MBA students are embarking into venture capital at a rapidly increasing rate. To meet the growing demand for knowledge in this field, the faculty at Columbia Business School has developed an expanded curriculum designed to prepare students for the challenges they will face.
We recently spoke with Professor Angela W. Lee ’07, faculty director at the Eugene M. Lang Entrepreneurship Center, founder of 37 Angels, and venture partner at Fresco Capital, about the nuances of how to work with limited partners (LPs) as a venture capitalist. She also offers advice to future fund managers on what the main goal of any venture capitalist should be and discusses how the business sector has changed over time.
CBS: What do LPs look for in fund managers?
Angela W. Lee: First thing is the track record. Track records can be defined in lots of different ways. One is certainly cash-on-cash multiple; another is internal rate of return. Another can be how much funding did the companies you invested in go on to raise later. Another can be how many exits you had. Another can be the number of jobs created. There are lots of different ways to quantify the track record of your career.
The second thing is an investment thesis that matches what the LPs are looking to invest in. So, if they really want to invest in renewable energy and you're investing in oil and gas, that's not going to be a good match.

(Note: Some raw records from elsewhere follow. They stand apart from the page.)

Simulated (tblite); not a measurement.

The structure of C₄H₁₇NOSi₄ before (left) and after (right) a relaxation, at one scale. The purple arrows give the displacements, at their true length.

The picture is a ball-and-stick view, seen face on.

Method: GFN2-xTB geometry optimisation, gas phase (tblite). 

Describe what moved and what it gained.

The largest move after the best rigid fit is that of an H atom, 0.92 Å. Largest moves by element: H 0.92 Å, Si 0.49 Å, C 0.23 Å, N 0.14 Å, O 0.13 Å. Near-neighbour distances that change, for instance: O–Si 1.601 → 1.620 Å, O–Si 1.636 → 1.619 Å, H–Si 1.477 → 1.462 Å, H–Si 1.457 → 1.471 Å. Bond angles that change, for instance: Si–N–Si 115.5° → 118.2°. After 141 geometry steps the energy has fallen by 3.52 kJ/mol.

Another is team dynamics and, within that, team turnover. For example, a lot of LPs care about tenure. That is important to analyze because VC funds last for 10 years. LPs want to know that the people they give money to are the people who are going to be investing money over the life of that fund. Being able to demonstrate good investor tenure at your firm is really important.
Finally, remember that venture capitalists have three jobs: We source great deals, we select the best ones to invest in, and then we support our companies through exit. You have to have an edge in each of those areas. Why do you have access to better deals than everyone else does? Why are you more uniquely able to select the best ones to invest in? And how can you support them?
CBS: Has your LP investment strategy changed in this market?
Lee: We've seen a very tumultuous market for the last couple of years. But I find that LPs want transparency. And sometimes when there's negative news, people tend to clam up. And I think that's the wrong thing to do. The biggest change that I'm seeing around LP management is increased transparency, which is not the same as increased involvement. Increased involvement is, “I'm gonna let you sit in on the investment committee meetings.”
CBS: Is there anything in this particular area that you feel should be touched on?
Lee: Traditionally, venture capital is, “I gave you money and now I own a percentage of your company.” But now there's venture debt. There's revenue-based financing, which is where you get a percentage of revenue. There are tons of funds where you invest in a multitude of venture capital funds. There's secondary investing. It's a really exciting time to be in venture capital because there are so many ways to get involved.
Wayne Gretzky has this great quote, which is, “I don't look at where the puck is. I look at where the puck is going.” I think a lot is going to change for venture capital in the next decade. And guess what? That's how long venture capital funds last. You have to think, “What am I uniquely suited to do as a fund manager, and what is my unique take on the market?”